There Is No Alternative?

“If you set out to be liked, you would be prepared to compromise on anything at any time, and you would achieve nothing” – Margaret Thatcher

At the age of 24, my claim to be one of ‘Thatcher’s Children’ is tenuous. She first took office 10 years before I was born, and photographs of her leaving Downing Street in 1990 are matched by ones in my mother’s family album of me toddling around with sticky be-jammed fingers, clutching a cuddly toy by the ear. The legacy of her personality and principles, however, has shaped many aspects of the world I live and work in – not least, as German Chancellor Angela Merkel has commented, “ by asserting herself as a woman in the highest democratic office at a time when this was not yet a given”.

Baroness Thatcher was and remains a ‘Marmite’ figure, as some of the reactions to her death have shown. For the purpose of this blog, I am more interested in her comment on compromise , and how thinking on what it means to compromise has developed since the days of “Tina” ( ‘There Is No Alternative’), as the late Prime Minister was sometimes known.

One of the interesting things about working at CEDR is how the services we provide encourage you to think about how you communicate in any given situation. Ideas and metrics like the Thomas Kilmann conflict style graph, for example, challenge the idea that a person only has one mode of dealing with conflict situations. While a person may have a ‘default’ conflict style, such as an approach rooted in “I am going to win this”, it is possible and depending on the circumstances beneficial to adopt a different mindset. Sometimes exchanging concessions to reach a compromise can be a useful thing to do – and at other times, it might be worth adopting a more interests-based collaborative approach to see if it isn’t possible to ‘make the pie bigger’.

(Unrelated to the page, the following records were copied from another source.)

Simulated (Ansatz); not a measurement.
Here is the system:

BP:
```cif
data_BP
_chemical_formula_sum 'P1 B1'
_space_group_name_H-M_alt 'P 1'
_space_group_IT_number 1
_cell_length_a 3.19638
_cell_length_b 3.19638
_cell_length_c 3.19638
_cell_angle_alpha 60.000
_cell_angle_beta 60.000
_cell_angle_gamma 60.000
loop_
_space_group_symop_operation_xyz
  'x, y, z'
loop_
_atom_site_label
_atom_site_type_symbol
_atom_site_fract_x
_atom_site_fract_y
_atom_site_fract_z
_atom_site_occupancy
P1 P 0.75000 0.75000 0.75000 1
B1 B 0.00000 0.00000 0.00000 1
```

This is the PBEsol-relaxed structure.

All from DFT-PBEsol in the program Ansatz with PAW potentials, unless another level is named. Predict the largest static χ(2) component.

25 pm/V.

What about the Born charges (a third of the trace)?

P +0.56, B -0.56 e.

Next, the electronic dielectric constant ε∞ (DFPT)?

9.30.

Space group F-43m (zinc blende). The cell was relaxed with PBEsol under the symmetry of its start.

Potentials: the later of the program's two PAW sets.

I also find the equivalences the remark makes interesting – by its logic, wanting to be liked means you will compromise, which means that you are less likely to achieve your objectives. Is this really true in every case? Compromising rather than collaborating might give you some rather than more, but equally, some is more than the ‘nothing’ Baroness Thatcher’s comment seems to want to avoid. Similarly, achieving something doesn’t mean that you can’t be liked: in fact, cultivating good relationships increases the likelihood of having productive discussions and achieving good outcomes. We can see this from Baroness Thatcher’s own life – if she hadn’t gotten to know and like Mikhail Gorbachev, they might not have been able to do business together after all.

The comment seems to embody a strong ‘either-or’ mentality – but in my time so far at CEDR  I have come to really believe that a more powerful mentality is one of ‘and’.  “How can we make sure that you and I both get what we really need? What else can we try? I hear what you say – and I understand why you are thinking and feeling this way.” Linking things with ‘and’ might represent bad grammar for some, but try saying these things out loud. Does it feel as though there’s more to share? And that suddenly, there’s more possibility?

One of Baroness Thatcher’s watchwords was ‘choice’, and I agree with her. I choose to look for ways of getting the best outcome for as many people as possible, to be a Nina – ‘Not Ignoring New Alternatives’ when looking at issues.